J.S. Bach’s lot as a parent was directly opposite of that of the father of Felix Mendelssohn, Abraham Mendelssohn, who once quipped “I grew up being the son of my father [the great philosopher Moses Mendelssohn] only to become the father of my son.” Bach’s sons may never quite have eclipsed the fame and achievement of their father, but they came quite close to doing so. Of the four sons of Bach on this program, Johann Christian Bach, the youngest, and Carl Phillip Emmanuel Bach, his older half-brother, were prolific, inspired, famous and eminent composers in their lifetimes. When Johann Christian Bach, who impressed and influenced the young Mozart, died in London in 1782, Mozart reported the death to his own father as a “loss to the musical world.”

Myths that masquerade as history die hard, especially alluring myths, and especially in music history. Among the most enduring myth that won’t die under the weight of evidence is the notion that J.S. Bach and his music were entirely forgotten in the decades following J.S. Bach’s death in 1750. A Bach revival is said to have begun with Felix Mendelssohn’s legendary 1829 Berlin performance of the St. Matthew Passion. In fact, Bach had never been forgotten. Rather his large-scale works, particularly sacred choral works, had not yet entered the repertoire of a rapidly emerging world of public concert life on the continent after the fall of Napoleon. Bach remained a revered figure among musicians and connoisseurs. Sara Levy, Mendelssohn’s great aunt, actually studied with Wilhelm Friedemann Bach, the eldest of Bach’s sons on today’s program, and amassed a collection of J.S. Bach manuscripts.

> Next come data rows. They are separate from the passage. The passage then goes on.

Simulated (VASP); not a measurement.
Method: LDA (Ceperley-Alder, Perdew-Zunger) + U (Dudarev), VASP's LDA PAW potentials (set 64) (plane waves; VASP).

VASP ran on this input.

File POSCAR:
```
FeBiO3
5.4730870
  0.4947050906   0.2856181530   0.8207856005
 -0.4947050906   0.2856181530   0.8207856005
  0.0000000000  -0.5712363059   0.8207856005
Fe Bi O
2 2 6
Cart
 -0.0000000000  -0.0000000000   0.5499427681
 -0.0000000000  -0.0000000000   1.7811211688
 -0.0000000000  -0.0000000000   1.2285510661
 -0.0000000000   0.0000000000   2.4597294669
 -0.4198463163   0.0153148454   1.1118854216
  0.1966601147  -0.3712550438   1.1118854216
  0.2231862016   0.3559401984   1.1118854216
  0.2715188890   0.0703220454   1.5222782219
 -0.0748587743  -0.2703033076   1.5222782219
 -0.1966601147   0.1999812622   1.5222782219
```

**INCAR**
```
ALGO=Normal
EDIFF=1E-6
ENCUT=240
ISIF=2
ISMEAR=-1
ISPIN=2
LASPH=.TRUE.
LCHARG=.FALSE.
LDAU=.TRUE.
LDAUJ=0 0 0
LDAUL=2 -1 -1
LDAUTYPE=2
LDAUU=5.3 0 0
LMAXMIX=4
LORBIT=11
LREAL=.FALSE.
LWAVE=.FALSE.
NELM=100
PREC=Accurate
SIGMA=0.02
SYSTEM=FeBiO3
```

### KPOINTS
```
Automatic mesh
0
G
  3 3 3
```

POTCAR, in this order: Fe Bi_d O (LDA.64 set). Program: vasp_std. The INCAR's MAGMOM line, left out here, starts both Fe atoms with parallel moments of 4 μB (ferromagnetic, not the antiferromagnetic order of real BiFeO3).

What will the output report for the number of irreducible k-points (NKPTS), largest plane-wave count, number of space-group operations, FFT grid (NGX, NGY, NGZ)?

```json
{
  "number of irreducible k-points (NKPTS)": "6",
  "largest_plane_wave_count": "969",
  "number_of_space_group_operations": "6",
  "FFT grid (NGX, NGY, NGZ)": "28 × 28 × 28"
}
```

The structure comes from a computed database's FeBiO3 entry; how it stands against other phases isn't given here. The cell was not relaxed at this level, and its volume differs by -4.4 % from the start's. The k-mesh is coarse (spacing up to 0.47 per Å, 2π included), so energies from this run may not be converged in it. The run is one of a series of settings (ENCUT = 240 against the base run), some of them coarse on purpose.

Bach’s sons not only benefitted from the fame of their father but, through their careers and their advocacy also helped sustain his memory. No one who encountered them was oblivious to who their father was. The mix of ambivalence, pride, anxiety, and rivalry involved in being a son of J.S. Bach and a musician is daunting to contemplate. Nonetheless, taken together, these four sons of Bach and their father constituted a dynasty without peer in the history of music. Wilhelm Friedemann was twenty-five years older than Johann Christian. He kept in close contact during the 1740s with his father J.S. Bach and his music owes the most to his father’s example. Wilhelm Friedemann’s life was quite colorful, marked by intrigues and financial instability and the subject of fictional accounts. Towards the end of his career he focused less on composition than on performance. He became famous as an organ virtuoso and a master of improvisation.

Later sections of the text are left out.